Two ways come to mind.
The first involves simply invoking the definition of the derivative at a point. If it exists, then it's equal to
[tex]f'(c)=\displaystyle\lim_{x\to c}\frac{f(x)-f(c)}{x-c}[/tex]
where [tex]h=x-c\iff x=c+h[/tex]. This means the limit in question is given by
[tex]\displaystyle\lim_{h\to0}\frac{\tan\left(\frac\pi4+h\right)-1}h=\lim_{x\to\pi/4}\frac{\tan x-\tan\frac\pi4}{x-\frac\pi4}=\lim_{x\to\pi/4}\frac{\tan x-1}{x-\frac\pi4}[/tex]

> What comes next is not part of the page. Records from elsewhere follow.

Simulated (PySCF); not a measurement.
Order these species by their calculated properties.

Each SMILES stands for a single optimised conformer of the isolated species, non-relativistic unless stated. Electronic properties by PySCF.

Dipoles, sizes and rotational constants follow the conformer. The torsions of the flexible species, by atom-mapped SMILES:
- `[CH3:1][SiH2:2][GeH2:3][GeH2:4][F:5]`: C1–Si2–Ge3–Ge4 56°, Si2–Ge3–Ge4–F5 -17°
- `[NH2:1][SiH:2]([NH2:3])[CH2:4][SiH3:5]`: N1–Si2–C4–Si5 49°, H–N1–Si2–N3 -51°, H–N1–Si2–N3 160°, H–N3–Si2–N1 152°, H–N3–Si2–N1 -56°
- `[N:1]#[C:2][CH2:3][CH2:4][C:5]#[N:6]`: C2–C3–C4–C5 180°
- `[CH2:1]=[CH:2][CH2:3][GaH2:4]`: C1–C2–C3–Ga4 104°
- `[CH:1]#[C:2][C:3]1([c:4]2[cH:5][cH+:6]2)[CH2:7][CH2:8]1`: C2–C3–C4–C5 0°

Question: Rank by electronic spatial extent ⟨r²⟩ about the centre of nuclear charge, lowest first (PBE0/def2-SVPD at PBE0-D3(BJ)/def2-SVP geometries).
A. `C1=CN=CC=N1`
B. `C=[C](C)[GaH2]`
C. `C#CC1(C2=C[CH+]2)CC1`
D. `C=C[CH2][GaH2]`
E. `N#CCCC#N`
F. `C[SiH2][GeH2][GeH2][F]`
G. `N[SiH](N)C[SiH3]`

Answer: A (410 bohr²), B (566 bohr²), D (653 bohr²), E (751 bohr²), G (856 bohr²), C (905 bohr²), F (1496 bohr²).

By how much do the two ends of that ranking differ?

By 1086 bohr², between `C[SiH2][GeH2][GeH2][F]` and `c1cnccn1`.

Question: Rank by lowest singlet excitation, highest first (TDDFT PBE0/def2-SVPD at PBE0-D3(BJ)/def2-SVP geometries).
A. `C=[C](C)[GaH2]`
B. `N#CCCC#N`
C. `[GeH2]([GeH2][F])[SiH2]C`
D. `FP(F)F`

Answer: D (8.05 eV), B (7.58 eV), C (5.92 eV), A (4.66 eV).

i.e. the derivative of [tex]f(x)=\tan x[/tex] at [tex]x=\dfrac\pi4[/tex]. We have
[tex]f'(x)=\sec^2x[/tex]
so the value of the limit is
[tex]f'\left(\dfrac\pi4\right)=\sec^2\dfrac\pi4=(\sqrt2)^2=2[/tex]
The other way to go about this is with trig identities. I seem to always forget the sum identity for tangent, but that's easily derivable if you know the corresponding (co)sine identities.
[tex]\tan\left(\dfrac\pi4+h\right)=\dfrac{\sin\left(\frac\pi4+h\right)}{\cos\left(\frac\pi4+h\right)}=\dfrac{\sin\frac\pi4\cos h+\cos\frac\pi4\sin h}{\cos\frac\pi4\cos h-\sin\frac\pi4\sin h}=\dfrac{\tan\frac\pi4+\tan h}{1-\tan\frac\pi4\tan h}[/tex]
[tex]\implies\tan\left(\dfrac\pi4+h\right)=\dfrac{1+\tan h}{1-\tan h}[/tex]
Now,
[tex]\displaystyle\lim_{h\to0}\frac{\tan\left(\frac\pi4+h}-1}h=\lim_{h\to0}\frac{\frac{1+\tan h}{1-\tan h}-1}h[/tex]
[tex]=\displaystyle\lim_{h\to0}\frac{(1+\tan h)-(1-\tan h)}{h(1-\tan h)}[/tex]
[tex]=\displaystyle2\lim_{h\to0}\frac{\tan h}{h(1-\tan h)}[/tex]
[tex]=2\displaystyle\left(\lim_{h\to0}\frac{\sin h}h\right)\left(\lim_{h\to0}\frac1{\cos h(1-\tan h)}\right)[/tex]
[tex]=2[/tex]